And whether the company's pay policy overemphasizes individuals
is usually not the central problem."
The first step in squelching
"over-competitiveness" is to make sure that both
team efforts and individual contributions are valued -- and
that one is not at odds with the other. "Team versus
individual doesn't have to be an either-or proposition; There
has to be clear accountability at both levels," McDermott
says. "What is this team trying to achieve? And who is
responsible for each piece of it?" If that's not clear
to your team now -- and it sounds as if it isn't -- it's something
you all need to sit down and talk out. "People often
become 'over-competitive' and begin trying to undercut one
another because they are afraid that, in a team setting, their
own contributions will get lost in the shuffle," adds
McDermott. "And without clear goals and clear accountability,
that does happen. So it's essential to hammer out who's doing
what, and why."
Beyond that, McDermott
notes, "people will unite behind a 'common cause,' some
compelling objective that everyone can buy into. When that
happens, individual differences tend to fade into the background.
So one question to ask here is, why is there (apparently)
nothing uniting your team? Has the team somehow lost its focus?"

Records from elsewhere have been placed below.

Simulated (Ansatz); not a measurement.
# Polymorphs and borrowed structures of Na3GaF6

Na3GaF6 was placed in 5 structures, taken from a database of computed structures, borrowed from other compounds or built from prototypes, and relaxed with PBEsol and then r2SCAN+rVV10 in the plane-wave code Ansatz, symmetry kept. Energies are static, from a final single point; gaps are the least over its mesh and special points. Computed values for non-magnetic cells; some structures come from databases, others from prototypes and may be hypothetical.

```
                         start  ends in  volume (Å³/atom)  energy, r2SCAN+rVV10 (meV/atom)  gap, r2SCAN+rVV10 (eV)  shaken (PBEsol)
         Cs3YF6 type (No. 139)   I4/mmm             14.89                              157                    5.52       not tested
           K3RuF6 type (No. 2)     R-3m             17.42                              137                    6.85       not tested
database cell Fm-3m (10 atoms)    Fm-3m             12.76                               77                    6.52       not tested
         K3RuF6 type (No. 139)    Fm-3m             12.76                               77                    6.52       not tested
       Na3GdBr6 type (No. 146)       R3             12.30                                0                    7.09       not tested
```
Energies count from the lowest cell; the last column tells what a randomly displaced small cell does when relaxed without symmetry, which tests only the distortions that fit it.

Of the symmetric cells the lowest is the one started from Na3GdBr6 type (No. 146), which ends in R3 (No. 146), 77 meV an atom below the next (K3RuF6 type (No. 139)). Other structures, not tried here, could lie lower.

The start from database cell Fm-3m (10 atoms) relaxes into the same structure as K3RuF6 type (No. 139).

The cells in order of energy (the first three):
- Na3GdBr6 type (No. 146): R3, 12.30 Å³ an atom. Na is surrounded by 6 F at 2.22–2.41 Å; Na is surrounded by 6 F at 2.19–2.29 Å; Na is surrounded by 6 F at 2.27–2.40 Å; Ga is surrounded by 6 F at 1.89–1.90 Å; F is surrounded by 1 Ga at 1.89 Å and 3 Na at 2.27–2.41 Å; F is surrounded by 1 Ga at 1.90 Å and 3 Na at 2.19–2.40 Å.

If so, it's up to the team leader to get things back on track
by reiterating just exactly why the team exists in the first
place, and making sure that everyone understands the point
of the whole exercise. Sometimes, the real difficulty is that
there is no good reason why a particular task needs to be
done by a team at all, McDermott says: "The idea of teams
has become so fashionable that some companies are trying to
apply it to everything they do -- but not every task is suited
to this approach. It's not one-size-fits-all. So, in cases
where people have trouble working together because they really
have no common goal, I've recommended disbanding teams altogether
and using some other structure instead." It's hard to
say, without knowing more of the facts, whether this is true
where you are -- but it could be.
But, alas, certain people
just have the wrong personality for teamwork -- i.e., are
hypercompetitive and perennially mistrustful of others. If
you make a real effort to analyze and fix what's creating
the internal strife there, yet one or more of your teammates
keeps throwing a wrench into the works, you may indeed want
to look around for some other team to join. Life is too short
to allow someone else's neurosis to trip you up.